It is a pleasure to return this Bill to this place after its positive reception, both here initially and in the other place more recently. Reforming business rates was a manifesto commitment, and having concluded our review of rates, the Bill seeks to deliver a fairer and more effective business rates system.

The amendments that the Government invite the House to support today are minor and do not change the policy intentions of the Bill, which we have debated before in this place. Two amendments deal with the penalties regime for the new duty on ratepayers in clause 13—they are designed to ensure that the penalties system is fairer—and the third is a minor and technical amendment that removes some obsolete wording as a result of another part of the Bill. I will deal with each amendment briefly.

Lords amendment 1 concerns the civil penalties that the Valuation Office Agency can apply if ratepayers do not provide information under the duty. These include an additional daily penalty of £60, which may only be applied if a ratepayer persistently fails to meet their obligations following an initial penalty notice. The Government have listened to the views of the experts in the other place and agreed to create an additional safeguard for ratepayers by capping the financial value of penalties that can be imposed under this provision. Daily penalties will be capped at £1,800, equivalent to 30 days’ worth of penalties. This change will also bring the valuation duty in line with the separate duty to provide His Majesty’s Revenue and Customs with a taxpayer reference number, for which a cap on penalties is already in place.

Lords amendment 2 concerns the penalty for the criminal offence of knowingly or recklessly making a false statement, an offence that is subject to higher penalties than simply failing to comply. The Bill prescribes that for a higher penalty to be applied, the VOA must be satisfied beyond reasonable doubt that the ratepayer has made the false statement knowingly or recklessly. Having reflected, we have recognised that we need to apply the same burden of proof to the procedure on appeal. The amendment therefore provides that the valuation tribunal must remit a penalty unless it is satisfied beyond reasonable doubt that the ratepayer has knowingly or recklessly made a false statement. This provides additional protection for ratepayers.
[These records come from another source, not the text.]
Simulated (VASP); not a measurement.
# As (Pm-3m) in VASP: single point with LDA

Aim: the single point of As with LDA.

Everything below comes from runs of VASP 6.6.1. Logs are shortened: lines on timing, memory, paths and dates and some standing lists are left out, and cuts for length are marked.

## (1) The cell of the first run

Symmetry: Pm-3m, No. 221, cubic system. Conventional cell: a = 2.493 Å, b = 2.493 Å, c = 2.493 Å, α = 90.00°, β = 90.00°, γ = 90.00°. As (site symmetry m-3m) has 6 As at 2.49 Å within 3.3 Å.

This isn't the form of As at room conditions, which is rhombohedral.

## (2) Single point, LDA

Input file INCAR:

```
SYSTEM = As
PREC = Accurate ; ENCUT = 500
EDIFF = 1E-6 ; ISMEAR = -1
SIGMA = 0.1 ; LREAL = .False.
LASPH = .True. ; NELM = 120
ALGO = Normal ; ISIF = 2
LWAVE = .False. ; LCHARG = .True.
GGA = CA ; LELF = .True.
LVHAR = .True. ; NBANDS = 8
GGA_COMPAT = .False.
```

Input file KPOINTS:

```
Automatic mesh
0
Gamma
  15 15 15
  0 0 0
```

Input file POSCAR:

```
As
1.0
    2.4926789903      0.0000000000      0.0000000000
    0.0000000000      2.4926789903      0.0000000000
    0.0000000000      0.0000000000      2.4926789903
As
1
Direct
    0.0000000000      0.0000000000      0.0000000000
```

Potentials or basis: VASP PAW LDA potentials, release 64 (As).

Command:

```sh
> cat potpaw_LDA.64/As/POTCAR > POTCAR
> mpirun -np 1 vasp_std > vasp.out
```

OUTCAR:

Finally, Lords amendment 3 is a minor and technical change to the Local Government Finance Act 1988, as a consequential effect of the provisions in the Bill concerning business rates multipliers. This is simply a drafting correction to improve the clarity of the statute book, and the Government do not foresee any practical effect.

The Government invite the House to agree to three minor amendments that were unanimously supported in the other place. Lords amendments 1 and 2 refine and improve the compliance framework for the new information duty, and Lords amendment 3 is a minor consequential change to improve the clarity of the statute book. I commend them to the House.